Washington, D.C. – Cause of Action Institute has secured access to a series of previously undisclosed memoranda of agreement between the IRS and the White House, which the IRS claims exempts it from prepublication review of its rules. The release includes agreements between the IRS and White House from 1983 and 1993 that contain “exemptions from regulatory review.”
The IRS has resisted providing the memos to Congress, which have been sought by the Senate Finance Committee but to-date have not yet been provided. The memos were also discussed in a recently released Government Accountability Office audit. However, until today, the memos have not been made public.
Click here to access the memos.
Cause of Action Institute President and CEO, and former federal judge, Alfred J. Lechner, Jr.: “Agencies of the federal government should not operate by secret agreement with the White House. Lawful prepublication reviews are critical to the regulatory process to ensure that rules are developed in a fair and transparent manner. The IRS has skirted these rules for far too long.”
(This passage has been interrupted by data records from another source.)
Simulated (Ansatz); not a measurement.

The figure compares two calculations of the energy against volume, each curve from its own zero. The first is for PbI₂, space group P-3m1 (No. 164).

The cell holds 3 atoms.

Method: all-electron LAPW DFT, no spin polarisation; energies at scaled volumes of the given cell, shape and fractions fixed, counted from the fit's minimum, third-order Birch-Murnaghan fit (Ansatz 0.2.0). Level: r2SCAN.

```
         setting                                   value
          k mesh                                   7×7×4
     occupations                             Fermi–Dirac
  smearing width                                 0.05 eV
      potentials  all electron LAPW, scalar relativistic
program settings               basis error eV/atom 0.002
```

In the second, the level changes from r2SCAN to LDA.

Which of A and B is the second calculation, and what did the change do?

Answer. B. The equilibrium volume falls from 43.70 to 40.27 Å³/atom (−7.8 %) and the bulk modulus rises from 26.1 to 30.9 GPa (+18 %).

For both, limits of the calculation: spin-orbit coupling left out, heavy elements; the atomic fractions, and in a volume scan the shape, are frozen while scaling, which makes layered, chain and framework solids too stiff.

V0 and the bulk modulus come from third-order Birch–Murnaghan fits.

Typically, agencies submit their rules to the White House Office of Management and Budget (OMB) for regulatory review before publication. However, the IRS has long claimed an exemption from this rule. As Cause of Action Institute argued to the Supreme Court in an amicus brief, “Over the past ten years, the IRS has submitted only eight rules to OIRA [the Office of Information and Regulatory Affairs] for regulatory review and deemed only one of those rules significant. Those eight rules are less than one percent of the final rules the IRS published in the Federal Register over the same period.”